Her words and her “weird chords” you can read about at length in the pieces pulled together in this compendium. Included in Reckless Daughter are some of the most open and thoughtful interviews Mitchell has ever given, as well as some of the finest snapshots of her complex, often spiky personality. Here are reviews of (almost) all her albums – the consensus masterworks, the curate’s eggs – and of live appearances she’s made in tiny clubs and glitzy concert halls. Here are the words of writers who’ve fallen, as I did, under the spell of her piercing honesty, her tingling musical intimacy, her coolly nuanced moods: Americans and Brits alike, men and women who know how uniquely brilliant she is.

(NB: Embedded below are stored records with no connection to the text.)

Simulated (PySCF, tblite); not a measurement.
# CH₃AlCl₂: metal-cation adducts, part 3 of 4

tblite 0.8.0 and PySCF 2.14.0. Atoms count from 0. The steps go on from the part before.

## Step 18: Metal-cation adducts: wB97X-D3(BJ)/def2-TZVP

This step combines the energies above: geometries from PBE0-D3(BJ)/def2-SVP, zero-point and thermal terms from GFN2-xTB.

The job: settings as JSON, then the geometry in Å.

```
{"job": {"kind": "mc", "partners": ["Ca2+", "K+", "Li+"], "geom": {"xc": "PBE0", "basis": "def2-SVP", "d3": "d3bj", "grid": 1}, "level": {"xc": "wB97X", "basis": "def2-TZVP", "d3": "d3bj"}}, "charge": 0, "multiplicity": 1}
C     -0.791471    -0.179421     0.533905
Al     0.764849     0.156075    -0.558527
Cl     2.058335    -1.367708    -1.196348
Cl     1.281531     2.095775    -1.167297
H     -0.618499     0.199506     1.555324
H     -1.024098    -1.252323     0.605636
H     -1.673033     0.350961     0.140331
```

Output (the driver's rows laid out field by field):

Some would say Mitchell has been her own worst enemy – has too often bitten the journalistic hands that stroked her. I choose to think she’s struggled to bear the weight of her talent and intelligence in an arena better disposed to the crass and the facile. True, she might have made life easier by not being quite so savage about the “three-chord-wonder” strummers who identify themselves as her disciples – but then why pretend they aren’t mediocrities when so many queue up to crown them the New Jonis? And when an artist has given us ‘The Arrangement’, ‘River’, ‘Car on a Hill’, ‘The Boho Dance’, ‘Amelia’, ‘Dog Eat Dog’, ‘My Secret Place’, ‘The Magdalene Laundries’, ‘Man from Mars’ and ‘If I Had a Heart’ – to offer a random smattering of marvels that span the length and breadth of her work – who are we to judge her character?  Many of Mitchell’s songs are great art. Almost all are emotionally complex, musically gripping. From the earliest virginal days of ‘Chelsea Morning’ to the late, husky despair of Turbulent Indigo‘s ‘Sex Kills’, Joni’s is a voice that belongs to her alone. So we should excuse her occasional impatience with the received idea that she is godmother to those who do nothing more useful than string together stale chords and trite musings and call them songs.

Granted, Mitchell’s own earliest compositions sound somewhat fey today. ‘Urge For Going’ and ‘Both Sides Now’ have a kind of fluting, pellucid innocence about them, while even she acknowledges that the winsome ‘Circle Game’ only has any currency these days as a campfire singalong. The first hint of her defining gravitas came with ‘Woodstock’, a song of starry-eyed hippie faith that, with its shimmery electric piano and curiously yodelled vocals, sounded a simultaneous note of dread. Personally I go a bundle on the grainy maturity of her vocal persona on such ’90s songs as ‘Passion Play’, ‘Come In From The Cold’ and ‘Nothing Can Be Done’, but they’re not to everybody’s tastes.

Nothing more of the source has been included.